Quote:
Originally Posted by Stormieweather
Is your assumption that the unemployed accountant won't be able to find work, so he'll "innovate" and "create" and make some sort of opportunity for a new job?
|
That is one of over 100 different possibilities. After all, accountants are overhead. Do not produce a product. Less accountants needed in the world means a more productive world.
So how does an accountant handle more properties? Well, in the 1900s, we invented telephones. Suddenly the accountant could do most work from his desk. Not constantly travel the factory or streets to do his job. Innovation. The reason a job that once took four accountants now takes three? Innovation. The accountant is empowered to do less labor while managing more properties.
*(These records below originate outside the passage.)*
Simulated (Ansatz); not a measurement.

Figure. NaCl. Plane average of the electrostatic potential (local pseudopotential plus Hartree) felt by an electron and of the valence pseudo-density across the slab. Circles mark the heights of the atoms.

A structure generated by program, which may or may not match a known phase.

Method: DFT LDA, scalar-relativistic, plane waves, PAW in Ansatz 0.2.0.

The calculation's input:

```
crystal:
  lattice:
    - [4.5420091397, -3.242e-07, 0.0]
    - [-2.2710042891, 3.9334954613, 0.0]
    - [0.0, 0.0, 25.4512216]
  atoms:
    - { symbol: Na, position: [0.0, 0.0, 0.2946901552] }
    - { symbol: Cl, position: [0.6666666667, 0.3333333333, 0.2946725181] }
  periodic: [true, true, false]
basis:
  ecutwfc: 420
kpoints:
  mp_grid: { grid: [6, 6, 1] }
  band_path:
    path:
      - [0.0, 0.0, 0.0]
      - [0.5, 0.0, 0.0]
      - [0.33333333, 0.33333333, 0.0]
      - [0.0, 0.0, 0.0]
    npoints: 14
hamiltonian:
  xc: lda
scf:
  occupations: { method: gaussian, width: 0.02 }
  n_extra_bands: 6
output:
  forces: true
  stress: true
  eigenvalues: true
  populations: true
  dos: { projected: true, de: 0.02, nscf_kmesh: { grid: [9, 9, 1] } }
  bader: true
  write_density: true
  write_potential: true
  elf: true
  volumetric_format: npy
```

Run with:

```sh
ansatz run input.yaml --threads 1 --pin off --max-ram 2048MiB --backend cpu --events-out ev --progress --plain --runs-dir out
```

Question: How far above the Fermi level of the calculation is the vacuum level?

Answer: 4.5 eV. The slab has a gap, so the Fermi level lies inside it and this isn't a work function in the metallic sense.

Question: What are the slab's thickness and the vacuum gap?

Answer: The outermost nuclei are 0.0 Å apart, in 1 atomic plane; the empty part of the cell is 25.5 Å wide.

Why are banks adding service charges? They will not innovate. Banks have the same people doing the same job. And must now soak customers via service charges because they still using the same number of people. Are harmful to the economy.
It the accountant goes broke or destitute, then he is not the type of person that free market economics empowers. He should be moving on from accounting to something more productive. To take his accounting experience with him to a new job in another company. Or create a business. That never happens when jobs are done with the same people every year.
Meanwhile, bean counters at Exxon decided to do the work with less people. Their shipping division reduced employees from 180,000 to 80,000 in a decade. While not implementing necessary innovations. As a result, an exhausted crew eventually crashed the Exxon Valdez onto rocks. That happens when productivity is generated by spread sheets and bean counters. Not by people who come from where the work gets done.
If an accountant could only handle 7-8 properties ten years ago and can only handle 7-8 properties today, then the company may be approaching bankruptcy. Innovations were not implemented due to a business school 'cost control' mentality. A greatest impediment to innovation is management that does not come from where the work gets done. That, instead, comes from business schools.
GM once proudly announced that every part in a car was made and assembled in 120 man-hours. Meanwhile, Toyota and Honda were doing it in 60 man-hours. Why were the latter more reliable, cost less, and superior? Because latter manufacturers innovated. Therefore were the patriotic companies that America needed.
GM later announced they had gotten their man-hours down to 70. Meanwhile Honda and Toyota were believed to have been building and assembling every part in only 30 man-hours. Therefore GM (many decades ago) was obviously headed for bankruptcy (as I was so blunt about that long ago). Because GM was unproductive. They assembled a car with too many people. Then blamed unions for not working hard enough. Unions did not stifle innovation. Only reason for failure was top management - who did not even have driver's licenses.
You don't become productive by dumping more work on each employee - as business school graduates assume. Innovate so that each employee does more work using less labor. That, BTW, was the lesson from William Edward Deming's famous bead experiment. Now located in the Smithsonian.
That lesson was also from Frederick Winslow Taylor in the 1910s. By simply empowering workers with knowledge, then two men who once took eight hours to load scrap steel in a rail car, instead, did the job in only two hours. By simply taking breaks at specific times. Another example of innovation.
Jobs are only created only when existing work is done with less people every year.